Steve Hauschildt Sequitur
By no stretch would it be accurate to call Ohio-born musician Steve Hauschildt an innovator. […]
By no stretch would it be accurate to call Ohio-born musician Steve Hauschildt an innovator. Both as one third of Emeralds and as a solo artist, the Midwestern synth guru predominantly relies on vintage analog hardware and uses the sounds those machines create to harken back to the warm and relatively simplistic arrangements explored by iconic artists like Giorgio Moroder, Harald Grosskopf, and Tangerine Dream. However, listening to the cosmic synth tapestries on last year’s excellent Tragedy & Geometry album never inspired any obvious comparisons or kitsch-induced grimaces; even though Hauschildt was never changing the musical landscape with his twinkling kosmiche compositions, his music bursted with austere beauty and unique character. Those qualities pervade much of Hauschildt’s latest LP, Sequitur, though they’re juxtaposed with a handful of forays into the realm of synth-pop, which are seldom as beautiful or unique.
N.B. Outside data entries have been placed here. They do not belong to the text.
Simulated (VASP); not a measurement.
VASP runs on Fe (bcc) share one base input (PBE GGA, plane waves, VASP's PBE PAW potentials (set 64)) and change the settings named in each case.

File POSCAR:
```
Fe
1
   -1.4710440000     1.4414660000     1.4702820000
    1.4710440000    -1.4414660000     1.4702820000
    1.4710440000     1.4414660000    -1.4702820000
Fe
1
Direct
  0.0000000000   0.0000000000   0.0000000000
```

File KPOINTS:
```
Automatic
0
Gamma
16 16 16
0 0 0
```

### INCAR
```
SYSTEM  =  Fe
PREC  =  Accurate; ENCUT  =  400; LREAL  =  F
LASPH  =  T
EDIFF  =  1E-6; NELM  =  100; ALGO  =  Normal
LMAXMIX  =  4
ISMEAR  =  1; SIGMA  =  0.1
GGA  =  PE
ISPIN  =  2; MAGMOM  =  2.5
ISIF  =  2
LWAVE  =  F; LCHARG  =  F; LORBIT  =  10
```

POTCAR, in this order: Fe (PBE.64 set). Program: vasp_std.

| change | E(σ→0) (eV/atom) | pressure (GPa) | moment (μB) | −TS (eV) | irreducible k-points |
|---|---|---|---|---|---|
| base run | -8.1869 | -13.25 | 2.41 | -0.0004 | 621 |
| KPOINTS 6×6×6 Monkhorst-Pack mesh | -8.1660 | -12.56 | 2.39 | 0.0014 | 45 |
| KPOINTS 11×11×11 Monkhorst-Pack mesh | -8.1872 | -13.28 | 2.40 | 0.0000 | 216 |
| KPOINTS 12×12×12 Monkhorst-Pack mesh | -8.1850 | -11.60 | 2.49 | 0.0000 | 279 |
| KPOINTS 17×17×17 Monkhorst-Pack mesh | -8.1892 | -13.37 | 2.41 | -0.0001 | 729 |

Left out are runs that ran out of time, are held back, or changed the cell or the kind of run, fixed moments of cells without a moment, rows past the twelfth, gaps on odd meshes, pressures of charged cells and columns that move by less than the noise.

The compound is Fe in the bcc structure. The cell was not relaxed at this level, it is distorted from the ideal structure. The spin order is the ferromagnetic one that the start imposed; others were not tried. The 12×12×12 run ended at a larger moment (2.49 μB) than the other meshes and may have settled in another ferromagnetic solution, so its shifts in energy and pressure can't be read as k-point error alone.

It’s entirely understandable why Hauschildt was curious to apply his skills on the keyboard to a pop-leaning format. Not only is he deft with composition and tone, the man is an outright genius when it comes to writing memorably touching melodies, and practically all of his work bears testament to the fact. But why tracks like “Constant Reminders” and “Accelerated Yearning” fall flat is less related to the songwriting and more about the sound selection. Hauschildt leans toward an almost dopey kind of playfulness during these moments, often times sounding something like a Muzak version of Daft Punk or Orchestral Manoeuvers in the Dark making lounge music. The vocoded lyrics on “Constant Reminders” (“We’re all connected, can’t you see that it’s true?”) come off a bit chincy and cliché. “Mixed Messages”—despite easily being the best of this ilk—uses what could very well be a preset demo from a Casio SK-1 as its central melody. None of which is the least bit terrible in and of itself, but when set alongside Sequitur‘s more immersive and transcendent tunes, the contrast in character and style is too stark to ignore.
Thankfully, most of Hauschildt’s eight-track LP further explores the sounds and themes that made Tragedy & Geometry the brilliant record it is. “Interconnected” opens the proceedings in a particularly lush fashion, boasting a synthetic choir pad, plinking arpeggiations, a warming bassline, and one hell of a poignant lead melody at its core. Frankly, the music is as comforting as it is downright beautiful. Things get a bit more mysterious and hypnotic down the tracklist, as “Sequitur,” “Vegas Mode,” and “Kept” put the listener into a kind of lucid suspended animation with their twinkling atmospheres and interwoven sequences. Sequitur ends with “Steep Decline,” the album’s longest song at five and a half minutes. (By comparison, the lengthiest tune on Tragedy was 11 minutes.) Hauschildt is unusually understated in his closing piece, maintaining a quiet hum of lulling tones and synths that never quite manage to swell to capacity. As the arrangement—carried by a softly thumping drum machine—continues growing in size and intensity, the moment of cathartic release seems just beyond the horizon, but is never reached. The restraint exhibited in “Steep Decline” can be refreshing, not to mention the difference between a gaudy or indulgent song and something more palatable and refined. Maybe it’s something that Sequitur could’ve used a little more of.